TOP TEN: Questions ‘Jumper’ Doesn’t Want You to Ask

Okay, this is the second in a stream of complaints about how Hayden’s character is a dickhead. So, he robs banks. Douche bag move right? Well how about this? He is watching TV and there are a whole bunch of people dying in a flood. We watch the news report as one man clings to a board for his life. Hayden looks at the screen, smirks and finishes what he was doing.

This is a moment in the film where you, as a thinking audience member, expect the next scene to be some kind of miracle rescue scene where Hayden used his powers for good. Nope, you don’t get that scene, the people in the flood died and Hayden teleports to some foreign land to fuck some foreign chick. Yup, that’s your superhero, he’s crazy lovable. I can’t wait to see what hijinx he’ll get in next because I really care about the heartless bastard now.

Imagine for a moment with me. Let’s pretend you can… TELEPORT! On top of that kick ass power let’s pretend that you can take someone with you wherever you go. I know what you are thinking, in your head you are saying, “Snap Dragon!” and who wouldn’t?

Now, let’s say Rachel Bilson is giving you the “Fuck Me” eyes. Do you a) Say, “Hey, I can teleport us to Rome, wanna go?” or b) Say, “Hey, how about we hop a plane to Rome with all this stolen cash I got?”

I’ll end this one here letting you know Hayden chose “b” and the beat goes on… Oh, and considering she screwed him pretty much the minute they landed in Rome, I would like to believe she was up for just about anything Hayden did or said.

The third question in our dickhead series culminates in the ultimate question. “Why does being a jumper turn you into a whiny piece of shit?” Now, to be fair, Jamie Bell’s character is not exactly a whiny piece of shit, but he is damn close, but Hayden’s character takes the cake. This is a bank robbing, heartless whiner and we are supposed to care about him and what happens to him as he is chased by a group of people called Paladins for only God knows what reason. If you have seen the film I have to assume you are with me at this point, and if you haven’t seen the film I have to assume (and can only hope) you never will.

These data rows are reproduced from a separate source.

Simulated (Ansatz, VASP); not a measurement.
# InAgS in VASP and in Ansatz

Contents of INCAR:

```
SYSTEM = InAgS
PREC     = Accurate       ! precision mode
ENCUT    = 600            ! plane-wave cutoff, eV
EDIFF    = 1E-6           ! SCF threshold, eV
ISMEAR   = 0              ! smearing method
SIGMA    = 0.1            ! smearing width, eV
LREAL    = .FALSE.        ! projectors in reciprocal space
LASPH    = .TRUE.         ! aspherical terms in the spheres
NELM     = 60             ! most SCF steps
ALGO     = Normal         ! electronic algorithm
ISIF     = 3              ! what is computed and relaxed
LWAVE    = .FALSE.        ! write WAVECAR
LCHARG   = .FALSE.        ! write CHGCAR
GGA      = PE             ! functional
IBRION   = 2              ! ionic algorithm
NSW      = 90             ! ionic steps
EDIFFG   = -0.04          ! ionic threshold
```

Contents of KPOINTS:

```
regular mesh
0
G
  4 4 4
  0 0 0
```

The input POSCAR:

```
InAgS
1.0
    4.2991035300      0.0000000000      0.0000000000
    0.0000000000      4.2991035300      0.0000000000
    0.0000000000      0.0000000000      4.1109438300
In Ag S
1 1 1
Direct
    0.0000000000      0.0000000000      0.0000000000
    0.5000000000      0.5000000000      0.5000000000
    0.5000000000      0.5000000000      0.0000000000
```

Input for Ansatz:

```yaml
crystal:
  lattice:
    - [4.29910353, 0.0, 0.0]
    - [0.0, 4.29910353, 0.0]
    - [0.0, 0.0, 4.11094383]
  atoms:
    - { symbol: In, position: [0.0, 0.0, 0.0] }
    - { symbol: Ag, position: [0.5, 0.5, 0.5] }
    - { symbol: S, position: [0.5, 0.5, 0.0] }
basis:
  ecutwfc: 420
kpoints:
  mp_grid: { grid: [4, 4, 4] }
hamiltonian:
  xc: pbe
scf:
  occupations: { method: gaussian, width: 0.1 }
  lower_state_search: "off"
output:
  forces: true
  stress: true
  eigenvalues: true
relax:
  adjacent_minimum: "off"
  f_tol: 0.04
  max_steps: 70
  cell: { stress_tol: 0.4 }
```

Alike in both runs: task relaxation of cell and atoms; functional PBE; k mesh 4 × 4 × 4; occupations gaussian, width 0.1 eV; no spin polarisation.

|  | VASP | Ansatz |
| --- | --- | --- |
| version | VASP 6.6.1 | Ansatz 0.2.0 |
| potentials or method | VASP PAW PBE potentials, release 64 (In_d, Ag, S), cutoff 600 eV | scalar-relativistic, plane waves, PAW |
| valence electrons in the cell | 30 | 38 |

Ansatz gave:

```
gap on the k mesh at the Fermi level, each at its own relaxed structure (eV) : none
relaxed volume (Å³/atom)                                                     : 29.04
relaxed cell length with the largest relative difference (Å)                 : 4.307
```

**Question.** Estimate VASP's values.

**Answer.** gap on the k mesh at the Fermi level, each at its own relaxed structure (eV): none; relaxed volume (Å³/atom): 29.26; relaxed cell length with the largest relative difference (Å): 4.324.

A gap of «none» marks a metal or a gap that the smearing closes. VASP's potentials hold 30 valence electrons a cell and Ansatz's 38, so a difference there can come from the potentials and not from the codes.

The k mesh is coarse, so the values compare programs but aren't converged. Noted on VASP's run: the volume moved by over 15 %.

This is a question that bothered my from the minute it happened. I have actually been searching for a condo here in Seattle for the past few months and I haven’t yet been asked if I would be paying in wads of stolen cash. Luckily Hayden’s character doesn’t have this problem. He was apparently able to buy not only a New York condo (a nice as shit one at that) but he also had a place in London I think. The kicker being, how the hell did he do it? Never once to we see him laundering money or working out deals with shady characters. We do see a back lit shelving system filled with stolen money from around the world, maybe he was so cool they just said, “fuck it” and let him have whatever he wanted.